Omid - Challenge 175

Published

January 17, 2025

Challenge Description

🔰 In the ID column, remove all instances of “X” if it appears consecutively more than once.

🔗 Link to Excel file: 👉https://lnkd.in/gNWC_HzJ

Solutions

library(tidyverse)
library(readxl)

path = "files/CH-175 Remove consecutive X.xlsx"
input = read_excel(path, range = "C2:D10")
test  = read_excel(path, range = "G2:G10") %>%
  replace(is.na(.), "")

result = input %>%
  mutate(ID = str_remove_all(ID, "[xX]{2,}")) %>%
  select(ID)

all.equal(result, test, check.attributes = FALSE)

Logic:
- str_remove_all(ID, "[xX]{2,}"): Matches two or more consecutive x or X and removes them from the string.
- replace(is.na(.), ""): Handles NA values by replacing them with an empty string.

Strengths:
- Conciseness: The mutate and str_remove_all functions make the transformation clear and efficient.
- Robustness: Handles missing values (NA) gracefully.
Areas for Improvement:
- None; the solution is well-suited for the task.
Gem:
- The use of str_remove_all simplifies the regex operation, keeping the code compact and readable.

import pandas as pd
import re

path = "CH-175 Remove consecutive X.xlsx"

input = pd.read_excel(path, usecols="C:D", skiprows=1, nrows=9)
test = pd.read_excel(path, usecols="G", skiprows=1, nrows=9).fillna("").rename(columns=lambda x: x.split('.')[0])

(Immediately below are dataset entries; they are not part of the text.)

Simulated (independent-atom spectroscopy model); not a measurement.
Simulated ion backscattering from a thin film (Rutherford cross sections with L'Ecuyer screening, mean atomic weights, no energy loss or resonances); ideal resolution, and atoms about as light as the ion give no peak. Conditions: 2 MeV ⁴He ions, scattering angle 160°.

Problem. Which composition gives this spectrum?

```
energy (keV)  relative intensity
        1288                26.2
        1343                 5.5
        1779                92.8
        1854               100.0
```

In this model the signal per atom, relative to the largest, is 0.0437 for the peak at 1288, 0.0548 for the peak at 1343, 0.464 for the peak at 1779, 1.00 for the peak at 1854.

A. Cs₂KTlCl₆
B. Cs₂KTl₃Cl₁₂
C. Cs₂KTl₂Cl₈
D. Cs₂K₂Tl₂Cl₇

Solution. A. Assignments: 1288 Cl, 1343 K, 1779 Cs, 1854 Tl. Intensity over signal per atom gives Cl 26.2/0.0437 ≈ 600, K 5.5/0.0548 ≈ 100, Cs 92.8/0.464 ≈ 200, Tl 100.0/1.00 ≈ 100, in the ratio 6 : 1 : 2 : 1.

input['ID'] = input['ID'].apply(lambda x: re.sub(r'[xX]{2,}', '', x))

print(input[['ID']].equals(test)) # True

Logic:
- re.sub(r'[xX]{2,}', '', x): This regex matches two or more consecutive x or X characters and removes them.
- apply: Applies the regex substitution to each value in the ID column.
Strengths:
- Efficiency: Regex handles all consecutive cases in a single pass.
- Clarity: The regex pattern is straightforward and self-explanatory.
Areas for Improvement:
- Edge Cases: If the ID column contains NaN, ensure these are handled gracefully.
Gem:
- The use of [xX]{2,} in regex is concise and effectively handles both lowercase and uppercase X.

Difficulty Level

This task is moderate to challenging:

Requires a strong understanding of row-wise operations and lag/lead handling.
Balancing edge case handling (e.g., first and last rows) with efficiency can be non-trivial.